STEMlab RED PITAYA SDR Transceiver Build Part 2

Now that the Stemlab Red Pitaya 125-14 module has been modified for use as an SDR (software defined radio), it is time to design and build a front end module with filtering, RF amplification and digital attenuation.

The Red Pitaya board has very wideband, high-speed ADC's that will digitize everything from DC up to tens of MHz and while this is desirable for a software-defined radio receiver, it is not without some downsides.

So what are the downsides:

• The ADC sees all RF energy within its analogue frequency bandwidth.
• Strong out-of-band signals separate from those we want to receive:
• Overload the ADC.
• Create unwanted intermodulation products. 
• Reduce dynamic range.
• Mask weak signals you want to be able to receive and hear.   

What is the solution:

Add band-limiting filters in front of the Red Pitaya's inputs to shape and limit the RF bandwidth presented to the ADC. It is crucial to prevent frequencies above half the ADC sampling rate (125 Megasamples per second) from entering the ADC.

As my Red Pitaya has a sample rate of 125 MSPS, the half-frequency value is therefore 62.5 MHz. This value is technically referred to as the Nyquist frequency and it is essential to prevent frequencies above it from entering the ADC.

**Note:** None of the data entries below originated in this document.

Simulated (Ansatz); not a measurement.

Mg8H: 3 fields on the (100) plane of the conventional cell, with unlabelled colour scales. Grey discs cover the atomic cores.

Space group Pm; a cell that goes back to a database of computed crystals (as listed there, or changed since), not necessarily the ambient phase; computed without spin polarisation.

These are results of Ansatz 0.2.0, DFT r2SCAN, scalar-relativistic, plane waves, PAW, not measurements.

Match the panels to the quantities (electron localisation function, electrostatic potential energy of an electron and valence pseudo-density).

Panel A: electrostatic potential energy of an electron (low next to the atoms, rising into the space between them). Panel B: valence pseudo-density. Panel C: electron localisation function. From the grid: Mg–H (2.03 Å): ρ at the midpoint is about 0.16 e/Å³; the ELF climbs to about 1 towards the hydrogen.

Practical Implementations:

• Add a Chebyshev or Elliptic Low-Pass filter to the Red Pitaya inputs with a cutoff frequency of 50 to 60MHz.
•  Fit switchable band-pass selection filters to the Red Pitaya Inputs.
•  Add some form of RF limiting to the Red Pitaya inputs.

The Red Pitaya does not contain any input filtering or protection to the ADC inputs so it should be considered mandatory that both filtering and protection are added before connecting an antenna in order to protect your investment!

Design Goals:

Having considered the practical implementations to filter and protect my Red Pitaya board, my thoughts turned to designing a suitable module that would meet the following criteria: 

• Provide strong out-of-band rejection of unwanted signals.

• Limit the level of signals presented to the ADC.

• Provide good dynamic range.

For the rejection of unwanted signals, I decided to utilize the band-pass filter that I designed for my Irwell HF Transceiver.

To limit the signal levels present at the ADC, I fitted a BAV99 high-speed back-to-back  diode pack on the input mod board that I featured in my previous blog post.

I added a 0.5 to 31.5dB  digital step attenuator to control the signal level presented to the ADC and therefore avoid it being crushed. The digital attenuator helps prevent overloading of the ADC,  reduces intermodulation and improves linearity, all of which helps preserve the dynamic range. 

My experiments and prototype work accumulated into a design that I present in the schematic diagram shown below:
 

Click image to enlarge to full size! 

The final design includes the following features:

• ESD protection at the RF input by way of a static "Gas Discharge Tube" and a "TVS diode pack".
• Placement for up to 10 dedicated bandpass filters.
• Option to fit a PE4302 or PE4312 digital step attenuator.
• Switchable low noise RF Amplifier to boost signals aton the higher frequencies.
  End PCB Design Supports the population of various MMIC device types.
• Solid-State RF signal path switching.

• Filter selection by either BCD logic or Serial Data over the I2C bus.
   

PCB design: 

Using my PCB design software, I laid out two PCBs for the project, first a main board  measuring 175mm by 80mm and next a small sub PCB measuring 80mm by 20mm. The sub PCB is used for building the filters, and each filter built requires a sub board.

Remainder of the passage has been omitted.